The report covered a three month period of inspection by the resident inspectors. The NRCs program for overseeing the safe operation of commercial nuclear power reactors is described in NUREG-1649, Reactor Oversight Process, Revision 4, dated December 2006.
NRC Identified
& Self-Revealing Findings No findings were identified
Licensee-Identified Violations
None
REPORT DETAILS
Summary of Plant Status:
Crystal River 3 began the inspection period in No Mode with the full core off-loaded to the spent fuel pool. The unit remained in this condition for the remainder of the inspection period.
REACTOR SAFETY
Cornerstones: Initiating Events, Mitigating Systems, Barrier Integrity
1R04 Equipment Alignment
.1 Partial Equipment Walkdowns
a. Inspection Scope
The inspectors performed walkdowns of the critical portions of selected trains to verify correct system alignment. The inspectors reviewed plant documents to determine the correct system and power alignments, and the required positions of select valves and breakers. The inspectors verified that the licensee had properly identified and resolved equipment alignment problems that could cause initiating events or impact mitigating system availability. The inspectors verified the following three partial system alignments through system walkdowns. Documents used to facilitate the system walkdowns are listed in the attachment.

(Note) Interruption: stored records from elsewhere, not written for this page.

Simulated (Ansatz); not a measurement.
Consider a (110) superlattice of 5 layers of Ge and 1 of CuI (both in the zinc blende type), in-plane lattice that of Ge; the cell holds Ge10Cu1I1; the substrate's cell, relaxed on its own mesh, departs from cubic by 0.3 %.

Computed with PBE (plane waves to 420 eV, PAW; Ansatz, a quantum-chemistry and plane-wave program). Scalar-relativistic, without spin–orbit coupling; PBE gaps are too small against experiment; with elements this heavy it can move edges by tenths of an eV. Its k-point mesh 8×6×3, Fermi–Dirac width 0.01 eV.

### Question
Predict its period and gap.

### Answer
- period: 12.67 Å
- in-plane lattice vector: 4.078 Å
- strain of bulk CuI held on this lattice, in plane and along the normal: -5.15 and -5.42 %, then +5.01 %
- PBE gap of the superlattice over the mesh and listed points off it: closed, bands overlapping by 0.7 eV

- control complex chiller CHHE-1A while CHHE-1B was out of service for planned maintenance
- A train decay heat removal (DHR), raw water (RW), and decay heat closed cycle cooling (DC) systems while B train emergency core cooling system (ECCS) was out of service for a planned outage
- decay heat closed cycle cooling pump DCP-1A, emergency diesel generator EGDG-1A, 4160 volt engineered safeguards (ES) bus 3A, and 480 volt ES bus 3A while DCP-1B was out of service for planned maintenance
b. Findings
No findings were identified
1R05 Fire Protection
Fire Area Walkdowns
a. Inspection Scope
The inspectors walked down accessible portions of the plant to assess the licensees implementation of the fire protection program. The inspectors checked that the areas were free of transient combustible material and other ignition sources. Also, fire detection and suppression capabilities, fire barriers, and compensatory measures for fire protection problems were verified. The inspectors checked fire suppression and detection equipment to determine whether conditions or deficiencies existed which could impair the function of the equipment. The inspectors selected the areas based on a review of the licensees probabilistic risk assessment. The inspectors also reviewed the licensees fire protection program to verify the requirements of final safety analysis report (FSAR) Section 9.8, Plant Fire Protection Program, were met. Documents reviewed are listed in the attachment. The inspectors toured the following five areas important to safety:
- auxiliary building spent fuel pool area
- motor control center (MCC) 3A1 and 3B1 areas
- HVAC equipment fan room (control complex 164 elevation)
- fire pump house
- emergency feedwater pump EFP-3 building
b. Findings
No findings were identified.
1R11 Licensed Operator Requalification Program
Resident Inspector Quarterly Review
a. Inspection Scope
On August 8, 2011, the inspectors observed and assessed licensed operator crew response and actions for Crystal River Unit 3 licensed operator simulator evaluated session SES-130.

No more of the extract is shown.